Whether you call it tic-tac-toe or naughts and crosses (Diffblue is a British company, after all), this game has been around in one form or another since ancient Egyptian times. I am sure that we all remember playing it as children—at least, until we realized the most likely outcome is a tie. Given the game’s futility, how has it stuck around for so long and what do its more modern iterations look like?
Tic-tac-toe and AI in Film
Back in 1983, tic-tac-toe featured in a favorite from my early life: the film WarGames. (Spoilers ahead). In the movie, tic-tac-toe was used to teach a computer that the only likely outcome from the game is a draw. The computer played against itself repeatedly until it realized the only way to avoid not winning was not to play at all.
Still from the movie WarGames (1983).
Tic-tac-toe’s Long History with Software Development
Tic-tac-toe has been used many times in tutorials for programming languages. Typically with a simple text-based output, people have learned the basics of logic, arrays and other programming concepts while re-creating this game.
It’s even been used as an educational tool for learning how to write unit tests.

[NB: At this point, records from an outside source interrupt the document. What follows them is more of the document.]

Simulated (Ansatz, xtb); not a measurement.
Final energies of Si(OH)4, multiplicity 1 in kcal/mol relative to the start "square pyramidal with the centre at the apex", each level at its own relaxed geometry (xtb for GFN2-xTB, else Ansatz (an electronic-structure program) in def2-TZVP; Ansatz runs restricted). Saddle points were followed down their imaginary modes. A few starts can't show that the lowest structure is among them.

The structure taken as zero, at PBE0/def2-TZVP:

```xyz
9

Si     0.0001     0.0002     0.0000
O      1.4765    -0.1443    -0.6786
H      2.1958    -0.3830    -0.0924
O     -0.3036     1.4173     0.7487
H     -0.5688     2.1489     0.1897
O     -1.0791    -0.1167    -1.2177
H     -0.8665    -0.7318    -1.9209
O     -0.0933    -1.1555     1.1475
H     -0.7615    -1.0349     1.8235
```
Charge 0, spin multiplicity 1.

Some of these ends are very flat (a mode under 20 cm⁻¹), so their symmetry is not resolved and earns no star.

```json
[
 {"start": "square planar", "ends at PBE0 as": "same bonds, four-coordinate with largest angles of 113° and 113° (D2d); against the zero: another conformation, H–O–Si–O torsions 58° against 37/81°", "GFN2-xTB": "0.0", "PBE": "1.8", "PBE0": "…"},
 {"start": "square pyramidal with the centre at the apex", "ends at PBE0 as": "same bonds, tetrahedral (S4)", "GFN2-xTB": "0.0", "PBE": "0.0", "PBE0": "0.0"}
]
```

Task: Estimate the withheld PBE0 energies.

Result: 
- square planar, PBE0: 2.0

Tic-tac-toe and AI in the Modern Era
It’s been possible to play tic-tac-toe against a computer for a long time. But over the last few years, Diffblue has been using tic-tac-toe to demonstrate our AI in Diffblue Cover. Here, we’re showing how Java unit tests can be written for a deliberately convoluted implementation of the game. The AI for Code engine that powers Diffblue Cover can write a complete unit test suite in a few seconds:
Tic-tac-toe has grown with technology through the generations and continues to be played and used today. So why is it so successful? In part, as new generations arrive, the lessons imparted by tic-tac-toe need to be learned by new generations. Taking these lessons even further, since the game is such a key part of childhood development, organizations that are looking for easy to understand demonstrations of their AI technologies are reviving these childhood games.
Which leaves us with a simple question: What’s next for this humble game?